Liquidity and Capital Resources
The term Liquidity and Capital Resources refers to a section of the Management’s Discussion and Analysis of Financial Condition that provides insights into the company’s need for cash as well as its sources of cash. A discussion of a company’s liquidity and capital resources can be found in its Form 10-K filing.
Management’s Discussion and Analysis (MD&A) of Financial Condition and Results of Operations is a required disclosure made by companies that fall under the jurisdiction of the Securities and Exchange Commission (SEC). Liquidity and Capital Resources is a subsection appearing in the MD&A that outlines the company’s sources of, and need for, cash. The discussion appearing in this section should allow the investor-analyst to understand if the company has the ability to generate enough cash to meet its future needs.
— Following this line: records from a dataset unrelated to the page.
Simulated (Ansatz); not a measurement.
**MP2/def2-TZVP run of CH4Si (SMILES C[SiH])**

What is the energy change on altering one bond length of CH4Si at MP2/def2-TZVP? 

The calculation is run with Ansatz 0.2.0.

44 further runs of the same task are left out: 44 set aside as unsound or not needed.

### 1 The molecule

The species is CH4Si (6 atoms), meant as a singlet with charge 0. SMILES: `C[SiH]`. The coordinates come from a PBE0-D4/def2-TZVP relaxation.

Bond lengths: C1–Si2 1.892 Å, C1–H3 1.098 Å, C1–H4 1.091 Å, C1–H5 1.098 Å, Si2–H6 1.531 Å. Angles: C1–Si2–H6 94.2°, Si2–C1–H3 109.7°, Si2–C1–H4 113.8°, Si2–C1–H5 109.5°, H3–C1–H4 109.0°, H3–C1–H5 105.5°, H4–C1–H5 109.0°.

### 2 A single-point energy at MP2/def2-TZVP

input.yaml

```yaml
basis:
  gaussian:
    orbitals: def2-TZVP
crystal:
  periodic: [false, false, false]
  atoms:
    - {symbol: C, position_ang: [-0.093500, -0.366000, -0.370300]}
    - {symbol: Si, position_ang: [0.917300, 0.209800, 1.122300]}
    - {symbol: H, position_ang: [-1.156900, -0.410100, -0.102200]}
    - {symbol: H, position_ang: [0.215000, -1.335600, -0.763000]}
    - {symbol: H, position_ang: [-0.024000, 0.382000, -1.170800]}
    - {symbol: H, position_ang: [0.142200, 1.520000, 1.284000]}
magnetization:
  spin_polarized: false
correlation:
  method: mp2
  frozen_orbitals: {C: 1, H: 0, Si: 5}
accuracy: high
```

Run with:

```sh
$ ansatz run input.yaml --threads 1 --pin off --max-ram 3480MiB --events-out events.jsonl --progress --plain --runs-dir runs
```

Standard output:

The purpose of this section is to enhance the discussion and analysis of information appearing elsewhere in the company’s Form 10-K in a way that:
- Enhances and explains information reported in the company’s cash flow statements.
- Discloses information not readily apparent when companies use the indirect method to prepare their cash flow statements.
- Augments disclosures regarding debt, financial guarantees, as well as related covenants.
Companies are required to disclose in their MD&A the following material information:
- A historical account of their sources of cash and capital expenditures.
- An assessment of the accuracy of cash flow projections appearing in the report.
- Anticipated changes in the company’s mix of capital resources.
- Balance sheet items indicative of the company’s financial strength.
In addition to a discussion of the company’s sources and uses of cash, the Liquidity and Capital Resources section of the MD&A should also include:
- Financing: use of external debt, off-balance sheet financing arrangements, derivatives linked to its common stock, use of stock as liquidity as well as the impact of likely changes to its credit rating.
- Covenants: actions the company takes to avoid breach of guarantees and related covenants, an assessment of the impact a breach will have on the company’s financial condition, in addition to sources of funds to pay these obligations.